IF YOU LIVE IN NEW YORK, PLEASE LET ME BORROW YOUR CAR
I drive a 2011 Jeep Grand Cherokee and if I didn’t take such horrible care of her, it wouldn’t be too out of line to say she’s my baby.
The tires are bald, my left blinker has been on the blink for longer than I care to admit, and as luck would have it, the A/C went out the week before I took her to Carmax. She’s got the mechanical issues only a mother can love unconditionally. And love her, I do.
Not to be too political here, but her true name is the Gray Pearl named after none other than the Black Pearl, helmed by none other than Captain Jack Sparrow.

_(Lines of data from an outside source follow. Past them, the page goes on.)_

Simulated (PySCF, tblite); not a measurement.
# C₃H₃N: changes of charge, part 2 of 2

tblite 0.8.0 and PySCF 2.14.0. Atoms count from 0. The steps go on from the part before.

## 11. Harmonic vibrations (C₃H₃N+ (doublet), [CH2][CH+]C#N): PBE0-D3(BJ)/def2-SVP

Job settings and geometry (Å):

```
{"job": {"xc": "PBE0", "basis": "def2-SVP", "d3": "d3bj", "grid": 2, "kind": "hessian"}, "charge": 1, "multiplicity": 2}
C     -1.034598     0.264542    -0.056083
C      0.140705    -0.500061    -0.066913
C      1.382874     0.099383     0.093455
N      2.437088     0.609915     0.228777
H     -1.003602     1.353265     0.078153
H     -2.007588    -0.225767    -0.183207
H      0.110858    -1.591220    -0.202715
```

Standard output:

I’m not a car fanatic, but when I finally faced the brutal fact that I was going to have to sell The Pearl, my stomach flipped. It’s not about selling my vehicle per se, it’s about what happens in the car. And what happens in the car is music.
The Verse
As a kid – and well into my high school years – weekend mornings were spent hitting the McDonald’s drive-thru with my dad on the way to softball tournaments hours outside of town. While he listened to AM radio – if you don’t know what AM radio is, politely see yourself out – this particular Saturday he played a CD my mom had just burned for him. And if you don’t know what burning a CD or Limewire is, politely see yourself out.
As the words Teenage Wasteland reverbed in the car, I turned to my dad speechless and asked who was singing. “The Who?” He asked me, appalled I didn’t recognize it. “Yeah, who?” I asked. What?
He must have been truly disappointed in me because we only listened to music in the car from that day on.
While he smoked a Marlboro Red out the window of his Ford Ranger, I was having a spiritual experience with Baba O’Riley mere inches away in the passenger seat.
The next half-decade of car rides was filled with The Boss, Van Morrison, The Eagles, and occasionally my mom would slide her CD in and play The Temptations, The Bee Gees, The Go-Gos, and for a real treat, ABBA.
The Chorus
Before my sister left for college, we’d drive for hours in her Jeep Wrangler with the top off and hit the nearest Jamba Juice which was 45 minutes ‘down the mountain.’ She showed me the secret menu – hello white gummy – and blew my 14-year-old mind with bands like Cartel, Panic at the Disco, and Cobra Starship. Once I got my permit, I repaid her favor by blowing her speakers – I’ve yet to tell I was the guilty party.
Eventually, I got my very own Jeep and blew those speakers as well – a Liberty named after Louis from OneDirection who I will marry.
I got my license before my older brother because I’m obviously way smarter than him. And as a result, he made me pick him up from all the high school parties. I now realize he was way smarter and completely played me.
One egregiously late evening, he and his friends crammed in the backseat smelling especially herbaceous, unplugged my iPod Shuffle, and plugged his in.
Banger after banger, it was A Tribe Called Quest, Wu-Tang Clan, Beastie Boys. Was my brother… cool? Was I? Were we?
Louis, my sweet, sweet Jeep met his fateful end on the final day of senior year. I left him totaled on the side of the road and missed my high school graduation.
Out of sheer panic that I was without a car and about to blow the speakers in my mom’s car, we hit the Jeep dealership and I drove off in . . . The Pearl.
The Outro
Louis got the job done, and may he rest in peace. But The Pearl was employee of the month.
For once in my life, I can truthfully say that I did not blow the speakers in my car. The year and model of my Jeep were subject to electrical issues particularly affecting the speakers. They weren’t blown, they were broken.
I had no speakers and no money to fix them, but I did have a phone and a cup holder. We called it the amphitheater and while it wasn’t ideal, it played sold-out shows for years until I saved up enough money to fix it. JK, I put it on my credit card and I’m still paying it off.
I look at The Pearl with her Avengers sticker peeling off the back left corner and a Sex Wax air freshener dangling from the rearview mirror. And I think about NYC. No windows to roll down on the train, no steering wheel, no AM/FM. Do I ask my Uber driver for the AUX? Do I listen to Pusha T in AirPods at a low volume? Or worse – do I start listening to podcasts?
Who Jenna will be without Jeep is yet to be discovered. But for now, I have exited the vehicle. And I’m depressed.